In Greek mythology, Hermes created the lyre . . . he was also considered the god of liars, believe it or not. Paul C (the C stands for Cheating, Lying Thief) and Islem knew that one. I should also give a shout out to my sisters Heidi and Kristin from whom I've withheld credit because of some unresolved conflict in my subconscious . . . here's your shout. Aaaaargh.

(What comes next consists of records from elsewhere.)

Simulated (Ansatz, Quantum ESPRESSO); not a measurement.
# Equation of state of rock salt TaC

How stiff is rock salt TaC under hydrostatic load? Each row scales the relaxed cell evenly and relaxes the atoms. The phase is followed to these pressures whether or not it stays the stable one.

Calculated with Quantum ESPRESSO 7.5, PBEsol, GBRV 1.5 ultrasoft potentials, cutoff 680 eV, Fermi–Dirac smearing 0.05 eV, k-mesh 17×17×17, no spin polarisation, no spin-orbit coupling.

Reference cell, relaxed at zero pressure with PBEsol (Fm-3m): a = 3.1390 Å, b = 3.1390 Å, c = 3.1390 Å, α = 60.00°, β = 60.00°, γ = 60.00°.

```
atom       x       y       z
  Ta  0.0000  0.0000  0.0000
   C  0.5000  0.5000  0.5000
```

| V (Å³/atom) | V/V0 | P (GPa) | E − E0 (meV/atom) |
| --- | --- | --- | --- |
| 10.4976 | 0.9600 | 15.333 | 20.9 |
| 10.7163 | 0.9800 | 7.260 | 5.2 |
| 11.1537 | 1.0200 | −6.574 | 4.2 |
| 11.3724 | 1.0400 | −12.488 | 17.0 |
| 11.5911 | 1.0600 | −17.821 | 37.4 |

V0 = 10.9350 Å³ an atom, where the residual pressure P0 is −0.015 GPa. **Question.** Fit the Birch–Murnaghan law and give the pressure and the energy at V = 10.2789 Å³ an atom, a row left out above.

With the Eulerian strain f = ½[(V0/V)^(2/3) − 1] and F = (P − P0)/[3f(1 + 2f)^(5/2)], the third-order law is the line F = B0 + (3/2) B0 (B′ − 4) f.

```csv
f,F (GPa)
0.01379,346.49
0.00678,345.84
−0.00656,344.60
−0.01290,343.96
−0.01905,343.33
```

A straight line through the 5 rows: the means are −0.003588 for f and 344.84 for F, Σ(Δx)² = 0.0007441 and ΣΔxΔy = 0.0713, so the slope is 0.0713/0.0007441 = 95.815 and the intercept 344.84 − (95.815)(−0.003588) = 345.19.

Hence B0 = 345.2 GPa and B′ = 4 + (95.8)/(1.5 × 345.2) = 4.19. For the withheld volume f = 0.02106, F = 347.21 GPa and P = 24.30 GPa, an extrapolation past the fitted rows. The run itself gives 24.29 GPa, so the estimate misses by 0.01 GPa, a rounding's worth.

That's exactly the sound some passengers (and perhaps some security personnel) will be emitting as their bodies are scanned by the new see-through security machines being installed in airports across the country. What I love about this one is the fact that, although every inch of their bodies will be visible through the millimeter-wave scanners, people are supposed to be consoled by the fact that their faces will be blurred out. I'm sure more than one passenger will be overheard saying, "Well, I'm sure they could see the Benjamin-Franklin-shaped birthmark on my upper thigh and that unfortunate unspeakable rash . . . but at least he couldn't see my face." Or . . . "Hey, Honey, you've got some broccoli stuck in your teeth." "Really?! Oh, good thing they blur out your face on the scanner. That would have been embarrassing." Other reasons to feel better about the scans: pictures of your naked body will not be saved, printed, or posted to the Internet, AND, if you'd rather not be part of the all-nude airline revue, you can always choose the pat-down instead.
So in honor or dishonor of the Patriot Act peep show, here's today's question:
Are millimeter waves considered ultra-violet waves or infrared waves? (Hint: yes, one of those options is indeed correct . . . the answer isn't "No.")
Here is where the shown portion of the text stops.